Delphic Oracle's Lips May Have Been Loosened by Gas Vapors

In ancient times, people from all over Europe traveled to Greece to have their questions about the future answered by the oracle of Delphi. Legend has it that she got her powers from vapors. Now, a four-year scientific study supports that notion.

August 14, 2001
4 min read

The oracle of Delphi in Greece was the telephone psychic of ancient times: People came from all over Europe to call on the Pythia at Mount Parnassus to have their questions about the future answered. Her answers could determine when farmers planted their fields or when an empire declared war.

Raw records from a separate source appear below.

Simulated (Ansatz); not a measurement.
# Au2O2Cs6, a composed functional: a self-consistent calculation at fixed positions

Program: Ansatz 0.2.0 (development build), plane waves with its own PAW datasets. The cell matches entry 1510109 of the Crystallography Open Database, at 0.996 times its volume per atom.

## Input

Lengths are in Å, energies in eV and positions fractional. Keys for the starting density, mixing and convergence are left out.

The Pythia, a role filled by different women from about 1400 B.C. to A.D. 381, was the medium through which the god Apollo spoke.

According to legend, Plutarch, a priest at the Temple of Apollo, attributed Pythia's prophetic powers to vapors. Other accounts suggested the vapors may have come from a chasm in the ground.

This traditional explanation, however, has failed to satisfy scientists. In 1927, French geologists surveyed the oracle's shrine and found no evidence of a chasm or rising gases. They dismissed the traditional explanation as a myth.

Their conclusion was aggregated by a modern misconception that vapors and gases could only be produced by volcanic activity.

Now, a four-year study of the area in the vicinity of the shrine is causing archaeologists and other authorities to revisit the notion that intoxicating fumes loosened the lips of the Pythia.

The study, reported in the August issue of Geology, reveals that two faults intersect directly below the Delphic temple. The study also found evidence of hallucinogenic gases rising from a nearby spring and preserved within the temple rock.

"Plutarch made the right observation," said Jelle De Boer, a geologist at Wesleyan University in Middletown, Connecticut, and co-author of the study. "Indeed, there were gases that came through the fractures."

Fractured Landscape

Greece sits at the confluence of three tectonic plates. The shifting of these plates continually stretches and uplifts the area, which is riddled with faults.

Several years ago, Greek researchers found a fault running east to west beneath the oracle's temple. De Boer and his colleagues discovered a second fault, which runs north to south. "Those two faults do cross each other, and therefore interact with each other, below the site," said De Boer.

Interactions of major faults make rock more permeable and create passages through which ground water and gases can travel and rise. From 70 to 100 million years ago, the limestone bedrock underlying the oracle's site lay below sea level, enriched with hydrocarbon deposits.

About every 100 years a major earthquake rattles the faults. The faults are heated by adjacent rocks and the hydrocarbon deposits stored in them are vaporized. These gases mix with ground water and emerge around springs.

De Boer conducted an analysis of these hydrocarbon gases in spring water near the site of the Delphi temple. He found that one is ethylene, which has a sweet smell and produces a narcotic effect described as a floating or disembodied euphoria.

"Ethylene inhalation is a serious contender for explaining the trance and behavior of the Pythia," said Diane Harris-Cline, a classics professor at The George Washington University in Washington, D.C.

"Combined with social expectations, a woman in a confined space could be induced to spout off oracles," she said.

According to traditional explanations, the Pythia derived her prophecies in a small, enclosed chamber in the basement of the temple. De Boer said that if the Pythia went to the chamber once a month, as tradition says, she could have been exposed to concentrations of the narcotic gas that were strong enough to induce a trance-like state.

Waning Power

The power of the Delphic oracle fluctuated and eventually lost favor as Christianity became the dominant religion of the land, said De Boer. Moreover, ancient legend suggests that the concentration of the vapors became weaker—possibly because the absence of a major earthquake failed to keep Earth's narcotic juices flowing.

Today, the water that helped transport the gases to the Delphic temple is tapped and siphoned above the temple to supply the modern town of Delphi.

The work by De Boer and his colleagues is an example of modern science helping archaeologists understand how ancient peoples lived. Another example among the ancient Greeks is the belief in Poseidon as the god of the sea and earthquakes. According to Harris-Cline, modern science associates the two with tectonic movement deep under the sea.

"Our scientific techniques are just beginning to detect the natural phenomena which the Greeks celebrated and appreciated 2,500 years ago with ritual activities at these special places," she said.